Several years ago I read Manja by Anna Gmeyer which was published by Persephone Books.
"Written in London by a young Austrian playwright in exile, Manja opens, radically, with five conception scenes one night in 1920. Set in the turbulent Germany of the Weimar Republic, it goes on, equally dramatically, to describe the lives of the children and their families until 1933 when the Nazis came to power.".
Not an easy book for me and I struggled with it but when I finally reached the last page I was glad I had read it. One of those books that you may never read again, but are there in your subconscious and, perhaps unknowingly, have left an impression that leads you on to reading other things.

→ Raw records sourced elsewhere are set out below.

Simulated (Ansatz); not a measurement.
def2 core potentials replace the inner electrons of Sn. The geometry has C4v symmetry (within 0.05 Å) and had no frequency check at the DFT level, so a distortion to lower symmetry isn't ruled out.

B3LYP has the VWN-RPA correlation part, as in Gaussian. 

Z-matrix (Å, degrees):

One discovery that delighted me when reading the introduction to Manja, was finding that it was written by Eva Ibbotson, who has been one of my favourite writers for some twenty+ years with her books of enchantment and wit, set in Vienna, Russia and South America. Another discovery was that she was Anne Gmeyer's daughter and the childhood she had described in her book The Morning Gift was based on that of she and her mother when they left Austria after the Anschluss. It made the perfect link for me.
I am revisiting my past posts on Eva Ibbotson as the author Amanda Craig, amongst others, has been discussing her on Twitter and asking why she is not better known. I have been joining in the discussion and decided to see what I had written about her in the past.
Eva Ibbotson is well known for her children's books, Which Witch?, The Secret of Platform 13, The Island of the Aunts and The Star of Kazan to name a few, but for me Eva Ibbotson is the author of books imbued with her love of music, opera and ballet that I have read so many times and which I turn to on many occasions when no other book will do. Though I love them all, the ones that appeal to me most are those set in Vienna.
Oh, how I want to visit this city and I am so determined to do so. Ever since I was a little girl this city has seemed to me to be a place of enchantment, the home of Johann Strauss, the Prater, the coffee houses, Sachertorte, the Schonbrunn, the home where Elizabeth of Austria reigned, she of the magical Winterhalter painting with flowers in her hair, the annual New Year's Concert and of the course, Viennese opera and operetta.
I have a copy of A Glove Shop in Vienna and other stories. I came across it in a second hand bookshop some
years ago and grabbed it straight away. I have just gone on line to see if there is a new edition of it as there have been of many of Eva's titles but not this one it seems. The one pictured left seems to be the only one available at the moment,
I read the opening paragraphs of the first story on the first page and knew that I had another gem in front of me:
"It was mid-December and a night of snow. All day the thick soft flakes had fallen quietly, covering the blank faced nymphs and satyrs on Vienna's innumerable fountains; blanketing the bronze rumps of the rearing horse on which dead warriors of the Habsurg Empire rode forever; giving the trees along the Ringstrasse a spare Siberian splendour.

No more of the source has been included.